The judging process has begun. The contest was to design an elemental tile for each of the four newly named elements, nihonium (Nh), moscovium (Mc), tennessine (Ts) and oganesson (Og).
Thank you to everyone who participated in the New Elements Contest; we received over 200 submissions from over 40 schools. Chem 13 News Magazine has been posting many of the submissions to the contest on Twitter.
After careful consideration, our University of Waterloo New Elements Team has selected the top ten submissions for each element.
We have asked our stakeholders to vote for the final four for each. We have over 20 judges from our original Periodic Table Project sponsors — 3M Canada, JWA Group, Chemical Institute of Canada, University of Waterloo Office of Research, University of Waterloo Department of Chemistry and our own Chem 13 News Editorial Board. Yuri Oganessian was also one of the judges — yes, that Yuri Oganessian!

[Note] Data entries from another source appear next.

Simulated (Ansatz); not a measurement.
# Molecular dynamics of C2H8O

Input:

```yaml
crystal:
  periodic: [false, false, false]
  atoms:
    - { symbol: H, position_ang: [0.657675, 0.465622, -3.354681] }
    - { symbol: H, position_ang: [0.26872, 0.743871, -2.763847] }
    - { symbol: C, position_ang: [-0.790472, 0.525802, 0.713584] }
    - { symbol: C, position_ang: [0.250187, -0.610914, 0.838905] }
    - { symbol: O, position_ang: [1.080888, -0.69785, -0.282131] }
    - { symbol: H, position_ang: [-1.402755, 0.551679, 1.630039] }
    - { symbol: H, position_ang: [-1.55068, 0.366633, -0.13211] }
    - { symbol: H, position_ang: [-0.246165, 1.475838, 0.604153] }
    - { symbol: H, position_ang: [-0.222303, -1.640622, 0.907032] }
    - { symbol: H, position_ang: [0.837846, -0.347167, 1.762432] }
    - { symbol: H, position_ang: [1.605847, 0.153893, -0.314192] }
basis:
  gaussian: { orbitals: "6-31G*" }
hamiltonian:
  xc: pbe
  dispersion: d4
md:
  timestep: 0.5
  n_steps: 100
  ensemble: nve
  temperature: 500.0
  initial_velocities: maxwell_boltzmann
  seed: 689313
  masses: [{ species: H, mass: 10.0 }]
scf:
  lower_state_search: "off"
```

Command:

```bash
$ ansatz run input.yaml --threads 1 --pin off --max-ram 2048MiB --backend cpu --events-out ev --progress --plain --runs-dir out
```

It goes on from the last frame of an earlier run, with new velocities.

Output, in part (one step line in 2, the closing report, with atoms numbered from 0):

During the month of May, we will have an online vote to decide which of the final four will be added to our Periodic Table Project. Return and vote!!! Encourage your students and all chemistry enthusiasts to check out the creative work done by high school students. With the final four we will post the description behind the creative process of each tile.
Contest process in a snapshot
Free Periodic Table Project app (iOS and Android)
While you wait for the announcement, have students download the free app for Apple, Blackberry or Android devices! The app has artistic tiles for each element on the periodic table along with descriptions behind the design. It also has the basic atomic properties of each element for students to readily access.
Background of Periodic Table Project
In 2011, we invited Chem 13 News’ readers to have their students artistically express an element on a 6” x 6” tile for the Periodic Table Project to celebrate the International Year of Chemistry. In 2013 we had a design contest for flerovium (Fl) and livermorium (Lv). In 2016 there were four newly named elements.